Splitting data into training and test sets (one of the most important concepts in ML in general)

Let’s create a training and test set with our data.

# Create a train/test split
train_split = int(0.8 * len(X))
X_train, y_train = X[:train_split], y[:train_split]
X_test, y_test = X[train_split:], y[train_split:]

len(X_train), len(y_train), len(X_test), len(y_test) # training features, training labels, testing features, testing labels

(40, 40, 10, 10)

How might we better visualize our data?

This is where the data explorer’s motto comes in!

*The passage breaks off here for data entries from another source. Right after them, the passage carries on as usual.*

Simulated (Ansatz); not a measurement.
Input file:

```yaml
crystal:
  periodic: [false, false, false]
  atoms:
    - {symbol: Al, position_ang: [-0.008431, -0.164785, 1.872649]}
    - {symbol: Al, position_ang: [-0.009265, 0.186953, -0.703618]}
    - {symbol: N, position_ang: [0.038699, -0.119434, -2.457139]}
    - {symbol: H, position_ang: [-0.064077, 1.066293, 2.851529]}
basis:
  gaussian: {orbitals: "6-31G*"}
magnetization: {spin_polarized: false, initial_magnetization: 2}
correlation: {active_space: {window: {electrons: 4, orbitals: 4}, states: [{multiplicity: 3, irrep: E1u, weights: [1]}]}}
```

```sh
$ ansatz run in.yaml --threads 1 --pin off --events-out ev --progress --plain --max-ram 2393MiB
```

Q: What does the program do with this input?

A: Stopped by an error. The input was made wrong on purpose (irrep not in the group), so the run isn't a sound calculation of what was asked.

“Visualize, visualize, visualize!”

def plot_predictions(train_data=X_train,
                     train_labels=y_train,
                     test_data=X_test,
                     test_labels=y_test,
                     predictions=None):
  """
  Plots training data, test data and compares predictions.
  """
  plt.figure(figsize=(10, 7))

  # Plot training data in blue
  plt.scatter(train_data, train_labels, c="b", s=4, label="Training data") # s = size

  # Plot test data in green
  plt.scatter(test_data, test_labels, c="g", s=4, label="Testing data")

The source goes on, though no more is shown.